Parents Raise School Security Issues in Response to CT Shooting
Superintendent says security measures constantly reviewed and updated.
From the opening moment of silence, the specter of the Newtown, Conn. school shooting that resulted in the death of 20 young students and six teachers hung over the Monday meeting of the Hopatcong Board of Education.
The fears of residents and the concerns of staff surfaced often during the meeting, even during a rambling discussion about the stalled contract negotiations with support staff.
Superintendent Charles Maranzano said he and the district’s administrative staff reviewed the safety protocols at recent meetings.

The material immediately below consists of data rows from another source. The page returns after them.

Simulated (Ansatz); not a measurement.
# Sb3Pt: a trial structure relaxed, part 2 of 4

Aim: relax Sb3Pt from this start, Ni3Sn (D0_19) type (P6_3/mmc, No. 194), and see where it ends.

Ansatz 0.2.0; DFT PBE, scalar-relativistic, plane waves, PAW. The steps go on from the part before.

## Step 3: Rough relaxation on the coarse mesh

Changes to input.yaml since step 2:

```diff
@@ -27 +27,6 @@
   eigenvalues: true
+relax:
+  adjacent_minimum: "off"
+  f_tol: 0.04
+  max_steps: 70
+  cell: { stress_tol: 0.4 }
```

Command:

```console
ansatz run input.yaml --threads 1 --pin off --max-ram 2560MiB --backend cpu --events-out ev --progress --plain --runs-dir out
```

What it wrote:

Those sessions were part of an on-going review of safety measures that include monthly drills for all schools, and desktop sessions with safety and crisis teams. The district has 76 safety protocols, Maranzano said. The school’s video system is tied into the Hopatcong police station, he said.
School board president Clifford Lundin said that the board recently hired a school safety officer for the high school, even though that person is not armed, and the rooms of the schools are marked on the outside to make it easier for police to find a particular room if necessary during a incident.
He said the board discussed placing police officers in each school, but the cost approached $750,000 annually.
“We go above and beyond,” Maranzano said. “But could you stop someone every time? Probably not.”
Several parents were concerned about the apparent ease by which a person can enter the Hudson Maxim School. They were concerned that while Maranzano said the main entrance was locked and entry requires calling the main office, that anyone entering with bad intent could be inside the school before anyone noticed. It was suggested that everyone planning to enter the school show and identification card and be forced to wait outside the school until the purpose for the visit was confirmed.
Lundin said that a school aide greets each person as they enter the school.
Maranzano said there has to be a balance between the need for security and the need to allow parents and others with business at the schools to enter.
He said there was a mild dispute with a parent Monday who was unhappy they were made to wait before being allowed to enter a school.
Police officer Andrew Diamond, who said he helped draw up the school’s security measures, said that the schools should have a double entry-door system which would allow someone to wait inside the school vestibule but not in the hallways, until their identification was verified.
Such a system would slow down anyone seeking to harm anyone in the school, and allow the to arrive. In Hopatcong, he said, police would be five minutes away.
He said the schools should have armed police in the hallways, not just to confront a possible intruder, but to deal with domestic abuse, drugs and violence that exist in the schools.
Resident Brian Sterling asked what it would take to get funds in the annual budget to pay for police coverage in the schools. He wondered if a question could be placed on the annual school ballot.
Lundin said that question could be placed on the annual ballot seeking an additional budget appropriation.
Maranzano said he welcomed comments and suggestions from residents, and urged those in attendance to email their thoughts to him.